Many girls naturally gravitate towards pink fluffy girly things and in all honesty, what is the harm, as in really?  Pink is a fun, happy and often innocent colour.  Is there an issue with girls being girly?  Does it make them into doormats? Does it encourage them to fulfil a pretty and submissive gender role?  No.  Thing Two loves pink....and cars...and heavy metal (& dead things). She's diverse.

To a child a colour is just that, a colour.  Any symbolism and connotations attached to it are purely manufactured by adult minds and then impressed upon children.

Saying that as a kid i hated pink, red was my fave colour.

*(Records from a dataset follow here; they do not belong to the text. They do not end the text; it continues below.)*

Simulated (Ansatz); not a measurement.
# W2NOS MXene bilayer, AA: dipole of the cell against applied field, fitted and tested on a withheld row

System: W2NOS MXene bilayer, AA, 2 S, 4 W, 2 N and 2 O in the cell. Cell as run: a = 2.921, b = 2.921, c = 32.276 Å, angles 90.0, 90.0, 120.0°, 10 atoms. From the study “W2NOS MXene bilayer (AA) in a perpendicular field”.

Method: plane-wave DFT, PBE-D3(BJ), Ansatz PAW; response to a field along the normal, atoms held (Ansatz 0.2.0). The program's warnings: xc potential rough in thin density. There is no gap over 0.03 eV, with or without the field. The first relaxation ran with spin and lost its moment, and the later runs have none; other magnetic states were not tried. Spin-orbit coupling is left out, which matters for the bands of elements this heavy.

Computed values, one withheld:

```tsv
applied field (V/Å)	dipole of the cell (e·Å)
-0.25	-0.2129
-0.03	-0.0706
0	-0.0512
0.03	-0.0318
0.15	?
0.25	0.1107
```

The thing that irks me however is unnecessary pinking of things.  If you look in say the Argos catalogue now you will see a baby gym...then a pink one.  A push-along walker...........and a pink one.  A bouncy chair............and a pink one.  THIS in my opinion is unnecessary.  I mean seriously the usual ones are bright, cheerful, unisex and great.  I think it's unnecessary to foist pink on things that don't need it but there's nothing wrong with having specific pink stuff. There isn't however a blue walker for instance, so it would seem the manufacturers deem the child friendly (unisex) one for boys?  There isn't a need to replicate it in pink with the only purpose of it being to market it towards girls who quite frankly are far too young to care.

 So what if a little girl adores fairies and princesses...... it's childhood. Why shouldn't she?  Why should we dictate what our children can and can't and even should and shouldn't like when it comes to something like colour? What's wrong with just letting them decide?  So what if a little girl likes pink and dolls and fairy wings...and likewise so what if she prefers a firemen costume and bob the builder toys.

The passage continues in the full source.